Prime Minister Andrew Holness's Atlanta visit included meetings with local business leaders including Elaine Grant-Bryan, the honorary consul for Jamaica in Atlanta. Photo from Twitter

In the map of Georgia’s trade offices around the world, Jamaica’s prime minister has noticed a glaring omission: the Caribbean.

During a visit to Atlanta and North Georgia over Easter weekend, Prime Minister Andrew Holness laid the groundwork for conversations he hopes to change that calculation for the state.

After speaking at an awards ceremony hosted by the local Jamaican Chamber of Commerce of Atlanta, Mr. Holness met with Mayor Keisha Lance Bottoms and received a proclamation read by a representative of Gov. Brian Kemp.

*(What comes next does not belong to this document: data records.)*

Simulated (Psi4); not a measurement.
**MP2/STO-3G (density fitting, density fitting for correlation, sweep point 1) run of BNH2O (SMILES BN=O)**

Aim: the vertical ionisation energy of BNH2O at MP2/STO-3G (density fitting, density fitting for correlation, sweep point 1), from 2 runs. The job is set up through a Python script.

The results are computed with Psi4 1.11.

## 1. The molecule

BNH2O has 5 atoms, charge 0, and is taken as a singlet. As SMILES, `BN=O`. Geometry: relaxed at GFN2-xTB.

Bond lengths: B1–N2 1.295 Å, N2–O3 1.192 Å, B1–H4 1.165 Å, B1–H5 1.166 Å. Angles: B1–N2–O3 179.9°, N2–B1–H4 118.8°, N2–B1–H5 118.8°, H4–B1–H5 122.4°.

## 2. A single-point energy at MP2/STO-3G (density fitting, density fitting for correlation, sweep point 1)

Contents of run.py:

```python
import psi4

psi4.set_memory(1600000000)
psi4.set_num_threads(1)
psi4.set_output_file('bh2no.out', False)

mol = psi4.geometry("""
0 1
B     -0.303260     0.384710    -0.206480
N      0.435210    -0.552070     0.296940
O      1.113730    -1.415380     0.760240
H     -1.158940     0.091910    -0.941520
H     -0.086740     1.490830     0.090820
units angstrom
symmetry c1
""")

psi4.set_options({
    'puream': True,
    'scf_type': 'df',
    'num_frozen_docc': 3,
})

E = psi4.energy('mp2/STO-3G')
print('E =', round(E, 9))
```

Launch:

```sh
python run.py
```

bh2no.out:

My next trip in Atlanta, I will be seeking to possibly have a meeting with the governor to have this done,” Mr. Holness told Global Atlanta in a phone interview, noting that his government has reached out to Mr. Kemp’s office to begin such conversations on the trade office. 

The visit comes at an opportune moment for the island of nearly 3 million people, the largest English-speaking country in the Caribbean.

“The best way to put it is that Jamaica is experiencing right now an economic rebirth. Jamaica is experiencing the highest consumer and business confidence that we have ever seen, and we have been measuring that now for the last 20 years,” the prime minister said.

Georgia needs not build a new foundation. Many members of the 58,000-strong Jamaican diaspora are small business owners engaged in global trade, and the state is already home to Jamaican-owned companies like Wincorp, which produces eggs sent to the hatcheries that fuel Jamaica’s poultry industry. (Mr. Holness visited the company’s operation near Gainesville on Friday, April 19.) 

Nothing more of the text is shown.